There exists, as there often does, 2 sides of user interface design. One is the side that hopefully most of us are acquainted with, a side that has the best interest of the user at heart. We strive to make things easy and intuitive for our users, to shepherd them through unfamiliar processes with minimal effort. In doing this, user experience professionals follow good design “patterns.” These concepts are essentially best practices for user interface design. They use established user data to create interfaces that are easy to follow, and most importantly – honest. Ignoring these, you can find yourself in the land of “anti-patterns” or practices that can confuse and bewilder a user. These are usually just mistakes and development versus any kind of out and out malignancy. But, there also exist “Dark Patterns;” patterns that are used with just as much (if not more) thought but not toward a user’s benefit. Instead these tricks, cheats, and charlatans would con the user into signing up for things they don’t want, buy services they don’t need, and agreeing to things they never would otherwise do. Let me be your Defense Against The Dark Arts instructor as we take a look at some common Dark Pattern um…patterns.
The Pre-Checked Checkbox
The first is so common it seems like most just accept that it’s how the internet works. It’s the “enabled checkbox” dark pattern. Tucked into things you usually would check like “create a desktop icon” or “create a start menu icon” there will be an invitation to “Download the NotMalwareWeSuperPromise Toolbar.” Users don’t want this toolbar. No one wants this toolbar. Why is it there? And furthermore why is it checked? If the person who had designed the UI had the user’s best interest at heart, he would have realized the user wanted the product he downloaded, and not a totally unrelated one. It’s disingenuous at best and downright dirty at worst. It’s present in websites as well. When signing up for a site you will often find the options for signing up for the newsletter, the “sure, I want ‘value added’ emails”, and “Some other entity you’re not telling me the name of wants to send me spam too? SIGN ME UP!” checkboxes already filled in. Thanks but no thanks, Internet. These options exist simply to trick a user to agree to things he doesn’t want to.
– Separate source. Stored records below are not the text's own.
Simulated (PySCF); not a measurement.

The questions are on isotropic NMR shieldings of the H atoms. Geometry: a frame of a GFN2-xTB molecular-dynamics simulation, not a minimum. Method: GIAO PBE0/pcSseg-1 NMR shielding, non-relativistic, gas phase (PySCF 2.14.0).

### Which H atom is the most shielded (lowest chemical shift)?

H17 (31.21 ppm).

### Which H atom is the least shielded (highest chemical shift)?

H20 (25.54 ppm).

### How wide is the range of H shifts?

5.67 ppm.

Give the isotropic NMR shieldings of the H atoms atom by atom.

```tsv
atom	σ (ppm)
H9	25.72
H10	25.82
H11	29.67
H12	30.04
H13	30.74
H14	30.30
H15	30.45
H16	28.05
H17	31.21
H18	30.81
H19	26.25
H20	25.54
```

Like the pre-checked checkbox, but more insidious because it comes without the visual cue, trick wordplay is designed in such a way as to make the user seem like he’s agreeing to one thing but in actuality is agreeing to something completely different. This is sometimes done by combining different ways of asking the same thing. Take this example:
At Next.Co.Uk, the user has a litany of questions he or she must muddle through in order to complete their order. Say the user plays their shell game and wants to save 25 cents and get free delivery. The Terms and Conditions, which only 7% of users read, lets the user know that he or she has just signed up for a subscription to the Next Catalog. You’re welcome, user.
The Roach Motel
Like Hotel California, some services on the web let you check in buy never leave. Signing up for a service is easy on some sites, sometimes too easy. But once a user is tired of an inbox crammed with a newsletter that is no longer relevant to their interests, alongside all the spam they inadvertently signed up for, getting out seems like a game of hide and seek. LA Fitness (full disclosure – I totally fell for this one) lets you sign up for their memberships online. It’s super easy to do. Don’t want to be a member anymore? Well apparently, while they have the technology to allow you to join their service, they have to use analog mail to let you quit. That’s right, you can sign up online but have to use stamp and paper to get out.
These tricks and tactics provide great short term rewards for their practitioners. I’m still a member of LA Fitness. Not because I like how I was treated, but because I’m too lazy to quit. They got me. It’s easy to catch people off guard on the internet, a world of small print and shady tactics. You have to stay on guard to keep your wallet secure, your inbox clear, and your computer bloatware free.
And if you’re a UI/UX professional, really think twice about a tactic if it is going to do anything but help your brand in the long run.